Sunday, January 31, 2016

Michael Pearce, Dmitri and the Milk Drinkers

Michael Pearce, Dmitri and the Milk Drinkers
HarperCollins (1997)

(Available from used booksellers.)

Dmitri Kameron (his grandfather was Scots) is approached by Anya Semeonova at the courthouse in Kurtsk, asking him to escort her outside for some air.  Then she disappears.  It appears she has somehow been taken away as a part of a convoy of prisoners headed for Siberia.  Dmitri, a young lawyer and the low man in the Kurtsk hierarchy, has to try to find her.  And he does, but becomes involved in the complex life of the prison camp.  And discovering a mass shooting of prisoners (which Anya witnessed) on the way to the camp.  Not actually a mystery, more of a novel of manners set in Russia in the late 1880s.  Pearce seems to have a thorough understanding of the culture of the time, and a feel for the  places (and politics) of Russia.  The "milk-drinkers" of the title are a Christian sect  (https://en.wikipedia.org/wiki/Molokan) which was quite unorthodox (it dates to the 14th century); drinking milk during religious days and festivals is one of their practices. 

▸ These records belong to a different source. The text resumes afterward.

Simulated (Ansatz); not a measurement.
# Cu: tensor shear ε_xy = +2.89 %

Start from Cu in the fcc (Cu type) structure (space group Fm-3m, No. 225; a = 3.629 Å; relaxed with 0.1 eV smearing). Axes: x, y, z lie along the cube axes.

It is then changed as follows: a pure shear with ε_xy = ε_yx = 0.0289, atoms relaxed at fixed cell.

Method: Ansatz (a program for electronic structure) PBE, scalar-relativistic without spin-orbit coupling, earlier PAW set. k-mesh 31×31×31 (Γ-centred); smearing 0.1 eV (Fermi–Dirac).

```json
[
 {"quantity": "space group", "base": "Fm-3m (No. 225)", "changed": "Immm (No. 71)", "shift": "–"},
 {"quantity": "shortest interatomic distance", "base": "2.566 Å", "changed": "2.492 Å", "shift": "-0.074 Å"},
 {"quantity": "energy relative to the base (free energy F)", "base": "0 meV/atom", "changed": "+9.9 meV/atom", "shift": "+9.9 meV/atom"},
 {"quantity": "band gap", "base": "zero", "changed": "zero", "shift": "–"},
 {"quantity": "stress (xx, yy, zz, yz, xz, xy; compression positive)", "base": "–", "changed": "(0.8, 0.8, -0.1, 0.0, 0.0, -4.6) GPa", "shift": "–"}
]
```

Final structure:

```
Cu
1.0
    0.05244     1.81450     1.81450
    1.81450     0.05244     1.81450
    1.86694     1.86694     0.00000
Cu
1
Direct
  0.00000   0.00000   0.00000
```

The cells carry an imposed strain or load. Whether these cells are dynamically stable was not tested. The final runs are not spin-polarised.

This is the first (of 2) books featuring Dmitri Kameron [the second is Dmitri and the One-Leggged Lady (1999)], and it is excellent.  Pearce is the author of the Mamur Zapt novels, set in Egypt in the 1910s, featuring Gareth Owen as the (British) head of the (Egyptian) secret police, and of the Sandor Seymour books (he's a multilingual officer with England’s Special Branch in the early 1900s); both series are, at their worst, very good.